Ah, the first post of a fresh new blog! Welcome to The Pickled Pencil!
I’d been tossing around a few different ideas on what would be a good opening article to set us in the right direction, but the Freakonomics Radio episode I stumbled upon the other day settled things for me. Pencils and economics. How perfect! (and how obvious!)
The episode (which you must check out) explores Leonard Read’s famous 1958 essay entitled “I, Pencil.” The host, Stephen Dubner, describes it as a “complex story about how a simple thing comes into being, and what a lowly pencil can teach us about solving some of the world’s hardest problems.” Emphasis on the word “complex.”
Here’s an excerpt from “I, Pencil”:
I, Pencil, am a complex combination of miracles: a tree, zinc, copper, graphite, and so on. But to these miracles which manifest themselves in Nature an even more extraordinary miracle has been added: the configuration of creative human energies—millions of tiny know-hows configurating naturally and spontaneously in response to human necessity and desire and in the absence of any human masterminding!
The essay is, of course, a defense of the free-market. But it is also a wonderful little primer on complex systems, on interdependence, and on how something which can seem so simple is, in fact, intimately connected to a multitude of other things, without which it could not exist.
Advocates of the free-market are often accused of pushing a heartless, individualistic, anti-social economics that is decidedly against the vision of Jesus and the Bible. However, I think “I, Pencil” offers a reminder that while this criticism may apply to some right-wing proponents of capitalism, it doesn’t really tell the whole story or accurately depict what it is many free-market thinkers actually believe.

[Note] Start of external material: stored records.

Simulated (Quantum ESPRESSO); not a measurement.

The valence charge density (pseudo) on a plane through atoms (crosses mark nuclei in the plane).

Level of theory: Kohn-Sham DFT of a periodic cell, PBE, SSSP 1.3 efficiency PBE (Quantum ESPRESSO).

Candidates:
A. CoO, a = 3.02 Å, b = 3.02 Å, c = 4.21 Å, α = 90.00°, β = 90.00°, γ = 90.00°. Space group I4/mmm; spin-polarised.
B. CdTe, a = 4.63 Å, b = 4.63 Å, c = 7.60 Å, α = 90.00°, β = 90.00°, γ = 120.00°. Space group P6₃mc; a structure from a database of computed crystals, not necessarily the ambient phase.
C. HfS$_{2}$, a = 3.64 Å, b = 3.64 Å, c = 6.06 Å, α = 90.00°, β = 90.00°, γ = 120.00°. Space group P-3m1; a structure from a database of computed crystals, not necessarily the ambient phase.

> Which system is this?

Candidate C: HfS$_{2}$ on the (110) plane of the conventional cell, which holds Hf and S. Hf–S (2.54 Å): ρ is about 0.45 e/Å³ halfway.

From Adam Smith onward, free-market economists have not only acknowledged the existence of economic interdependence, but have argued that it makes all of us materially better off. Compare this to the 58% of Michigan voters who supported Bernie Sanders and believe free trade hurts the United States (which, as NPR reports, has had very little to do with the 50-plus year decline of Michigan and Detroit). While we’re on the subject, Donald Bourdeaux over at Cafe Hayek makes a great point, that celebrating a decline in trade is like celebrating a decline in human knowledge and technological know-how.
When it comes to complexity, “I, Pencil” may not go far enough. Now, to be sure, our friend Mr. Pencil has a large and varied family tree which no government office could ever statistically aggregate, and then plan and coordinate. But there’s another type of complexity, a deeper part of the economic system that isn’t directly concerned with physical tools and raw materials but with ever-changing human knowledge, desires, and expectations across time.
The Big Questions
Why, for example, should the pencil be made of wood and not a thousand alternatives? And why cedar and not oak or birch? And what happens if there’s some sort of disaster and the supply of cedar is choked off? Or if the demand for cedar increases because it becomes suddenly fashionable for home construction or use as living room furniture? And how do we communicate this news to everyone who might want to use cedar and make them aware that there are now other, more urgent needs society has for cedar, and then move them to respond? And how do we decide which needs are urgent and which needs are not? And, finally, since all things are connected, how do we make sure this ever-changing knowledge/information (some of which can’t really be put into words or numbers, some of which isn’t even realized consciously) finds its way to consumers who may not even know they’re in need of it (or aren’t in need of it at the present moment)? F. A. Hayek’s 1945 article “The Use of Knowledge in Society” tells us how society solves these problems (and serves as a useful, though more technical, classroom companion to “I, Pencil”).
Hayek’s Answer: The Price System
This post is getting a little long for my taste, so let me finish up with a quote from Hayek and some comments:
Fundamentally, in a system in which the knowledge of the relevant facts is dispersed among many people, prices can act to coordinate the separate actions of different people in the same way as subjective values help the individual coordinate the parts of his plan.
In other words, the price system allows complex societies to coordinate their use of scarce resources across time in deference to what human beings value in the same way your personal value scale helps you choose pancakes or an omelet for breakfast. It brings human needs and wants into relationship with the earth’s scarcity and directs human energies accordingly. And, as Leonard Read would remind us, the price system can only function in a society where peaceful, voluntary trade is permitted, which, in turn, can only exist if property rights are reasonably secure. Coercion, theft, and fraud; inflation, protectionism, and trade manipulation; whether by government or some private cartel, all interfere in the smooth operation of our most incredible example of economic connectedness and spontaneous social order: the price system. Without it, we’d have no pencils (or at least very bad pencils, perhaps evens pickled ones).
Thanks for reading!
P.S. I’d love to hear from anyone who might critique my understanding of Hayek or elaborate a bit on my thoughts.